Relation between (the $2 \pi$ in) Gauss-Bonnet and in Cauchy's differentation formula

Question

When I 1st saw Gauss-Bonnet, I was wondering if this $2 \pi$ had any relation with the $2 \pi$ in Cauchy's differentiation formula. Maybe a better question is to ask about the relation between Gauss-Bonnet and Cauchy's differentiation formula. I recall the $2 \pi$ (or $\tau$) in Cauchy's differentiation formula is to do with homotopy with a circle in the original Cauchy's integral formula. I guess Gauss-Bonnet will have something to do with circles or spheres. So far I know only some basic version of Gauss-Bonnet and not yet its generalisations.

Okay so not exactly any question yet ummm...

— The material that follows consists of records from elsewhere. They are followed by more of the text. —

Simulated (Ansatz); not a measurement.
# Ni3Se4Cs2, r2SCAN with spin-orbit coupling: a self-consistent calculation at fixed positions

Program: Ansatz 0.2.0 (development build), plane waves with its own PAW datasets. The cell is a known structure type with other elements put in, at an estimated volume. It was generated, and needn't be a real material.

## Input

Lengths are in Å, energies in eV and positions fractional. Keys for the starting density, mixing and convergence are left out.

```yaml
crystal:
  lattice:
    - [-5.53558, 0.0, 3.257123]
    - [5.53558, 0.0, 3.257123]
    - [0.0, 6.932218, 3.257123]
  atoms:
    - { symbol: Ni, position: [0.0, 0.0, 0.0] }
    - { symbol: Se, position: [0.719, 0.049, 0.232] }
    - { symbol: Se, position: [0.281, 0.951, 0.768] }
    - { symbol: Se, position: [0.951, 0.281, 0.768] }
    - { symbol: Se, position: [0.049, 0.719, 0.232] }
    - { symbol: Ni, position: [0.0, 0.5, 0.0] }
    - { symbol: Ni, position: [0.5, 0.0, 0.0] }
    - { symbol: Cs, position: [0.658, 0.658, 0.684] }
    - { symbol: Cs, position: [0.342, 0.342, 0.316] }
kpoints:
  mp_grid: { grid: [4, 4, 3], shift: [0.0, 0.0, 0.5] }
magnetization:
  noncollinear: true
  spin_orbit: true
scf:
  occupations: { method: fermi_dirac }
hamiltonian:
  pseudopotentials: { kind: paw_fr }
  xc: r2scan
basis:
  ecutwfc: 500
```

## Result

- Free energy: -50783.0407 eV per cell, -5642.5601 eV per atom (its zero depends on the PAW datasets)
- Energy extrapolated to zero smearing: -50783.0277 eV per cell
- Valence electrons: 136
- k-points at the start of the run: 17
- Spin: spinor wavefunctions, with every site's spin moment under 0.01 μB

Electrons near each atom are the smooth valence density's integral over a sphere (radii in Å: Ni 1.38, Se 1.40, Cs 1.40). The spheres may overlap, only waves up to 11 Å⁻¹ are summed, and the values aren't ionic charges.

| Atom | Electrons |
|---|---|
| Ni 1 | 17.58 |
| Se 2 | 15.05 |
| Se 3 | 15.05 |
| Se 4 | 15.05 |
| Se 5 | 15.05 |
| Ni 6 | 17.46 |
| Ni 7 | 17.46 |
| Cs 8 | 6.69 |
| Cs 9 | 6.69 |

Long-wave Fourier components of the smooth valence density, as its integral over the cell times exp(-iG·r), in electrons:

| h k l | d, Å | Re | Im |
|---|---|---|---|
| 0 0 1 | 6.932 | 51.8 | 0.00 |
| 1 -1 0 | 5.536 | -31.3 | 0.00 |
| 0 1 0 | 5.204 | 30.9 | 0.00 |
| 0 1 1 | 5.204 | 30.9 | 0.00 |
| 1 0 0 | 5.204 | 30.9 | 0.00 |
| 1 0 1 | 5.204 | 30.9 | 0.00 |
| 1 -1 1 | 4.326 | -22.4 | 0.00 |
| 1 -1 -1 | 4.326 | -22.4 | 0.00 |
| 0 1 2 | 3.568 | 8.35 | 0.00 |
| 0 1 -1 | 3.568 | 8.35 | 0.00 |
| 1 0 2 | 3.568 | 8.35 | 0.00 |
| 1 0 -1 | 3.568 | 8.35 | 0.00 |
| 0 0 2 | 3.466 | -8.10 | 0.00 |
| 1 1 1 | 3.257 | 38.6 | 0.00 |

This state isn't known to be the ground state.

1. Where does the $2 \pi$ come from in Gauss-Bonnet? Is it something to do with circles or spheres (Or $S^n$)?

2. Is the $2 \pi$ in Gauss-Bonnet related to the $2 \pi$ in Cauchy's differentiation formula?

3. What's the relation of Gauss-Bonnet with Cauchy's differentiation formula?

Answer 1

The Gauss-Bonnet theorem can be seen as a limiting continuous case of a simpler theorem, to do with surfaces made out glued-together polygons. To each point $p$ on such a surface, we can measure the angle $\theta(p)$ "visible" around $p$. If $p$ lies on a face or an edge we have $\theta(p) = 2\pi$, but on the corners things are different: if $p$ lies on the corner of a cube then $\theta(p) = 3 \pi / 2$ for example, while a point on the corner of a tetrahedron would have the visible angles adding to $\theta(p) = \pi$. We could also imagine gluing together "too many" polygons along their edges, to get a point with $\theta(p) > 2 \pi$.

Define the angle defecit at a point to be $\delta(p) = 2\pi - \theta(p)$, so $\delta(p) = 0$ for everything except corner points, where it measures "deviation" from being flat. Then we have a discrete analogue of the Gauss-Bonnet theorem: for any polygonal surface $S$, $$ \sum_{p \in S} \delta(p) = 2 \pi \chi(S),$$ where $\chi(S)$ is the Euler characteristic of $S$. We can quickly check this for the tetrahedron for example: $\delta(p) = \pi$ at the four corner points, so we have $\sum_{p \in S} \delta(p) = 4 \pi$. On the other hand, the Euler characteristic of a tetrahedron is $2$, since it is homeomorphic to a sphere. Of course the wonderful thing is that no matter how you assemble polygons to make a (orientable) surface, the sum of the angle defecits only depends on the underlying topology. You can read more about this in the wonderful book Mostly Surfaces by Richard Evan Schwartz.

The differential geometry version of Gauss-Bonnet is some kind of limiting version of the above: the Gaussian curvature $K$ is the infinitesimal version of the angle defecit, and we have $$ \int_{S} K \, dA = 2 \pi \chi(S).$$ The interpretation of the $2 \pi$ here being an angle also makes sense from dimensional analysis: area has units of $[\mathrm{length}]^2$ while Gaussian curvature has units of $[\mathrm{length}]^{-2}$, so the integral of one over the other should be dimensionless. (A good rule of thumb is to always assume that a $2 \pi$ appearing in a dimensionless quantity is an angle).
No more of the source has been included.